This is an archived article that was published on sltrib.com in 2015, and information in the article may be outdated. It is provided only for personal research purposes and may not be reprinted.

Summer typically brings a seasonal slowdown in the business of finding and renting office space.

But not summer 2015 in Salt Lake County, according to a new report from Cushman & Wakefield | Commerce.

The Salt Lake City-based real-estate firm notes that office leasing and sales activity in Utah's most populous county saw an uncharacteristic surge through July, August and September.

Utah's humming economy, business-friendly demographics and a spate of new transit-oriented developments are big drivers in that demand, analysts said.

Instead of taking it easy, office tenants seeking to expand seemed to shop the market with a new sense of urgency during the summer, according to Mike Richmond, executive director at Cushman & Wakefield|Commerce.

"Folks knew that if they waited," Richmond said, "the space they were interested in would be leased by somebody else."

Office vacancy rates are hovering at about 10.1 percent.

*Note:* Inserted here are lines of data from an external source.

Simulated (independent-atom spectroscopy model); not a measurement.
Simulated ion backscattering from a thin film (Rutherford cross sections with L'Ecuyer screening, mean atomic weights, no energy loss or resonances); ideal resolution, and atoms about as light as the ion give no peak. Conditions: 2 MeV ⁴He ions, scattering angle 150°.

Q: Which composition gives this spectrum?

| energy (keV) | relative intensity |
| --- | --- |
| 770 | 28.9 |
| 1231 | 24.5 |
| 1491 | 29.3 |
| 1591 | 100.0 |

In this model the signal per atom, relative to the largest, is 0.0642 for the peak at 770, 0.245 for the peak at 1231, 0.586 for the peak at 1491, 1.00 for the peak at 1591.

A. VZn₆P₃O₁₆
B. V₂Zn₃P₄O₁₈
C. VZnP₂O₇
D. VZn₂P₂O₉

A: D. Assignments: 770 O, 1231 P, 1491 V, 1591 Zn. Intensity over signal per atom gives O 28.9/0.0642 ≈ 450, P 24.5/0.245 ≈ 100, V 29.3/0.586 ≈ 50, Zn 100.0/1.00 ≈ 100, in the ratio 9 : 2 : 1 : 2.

Also telling: Demand is coming in large chunks, Richmond said, with some tenants seeking large square footages of additional office space.

Heightened demand and limited office-space inventories are likely to keep activity high through year's end, according to the report. That's true, even with nearly 1,763,922 square feet of new office space currently under construction across the county.

While the bump in market activity shows up countywide, the firm's market snapshot singled out Fort Union as "one of the most competitive geographic areas in the Salt Lake valley."

Transit-oriented development projects, or TODs, are adding more fuel to the trend, judging from recent deals.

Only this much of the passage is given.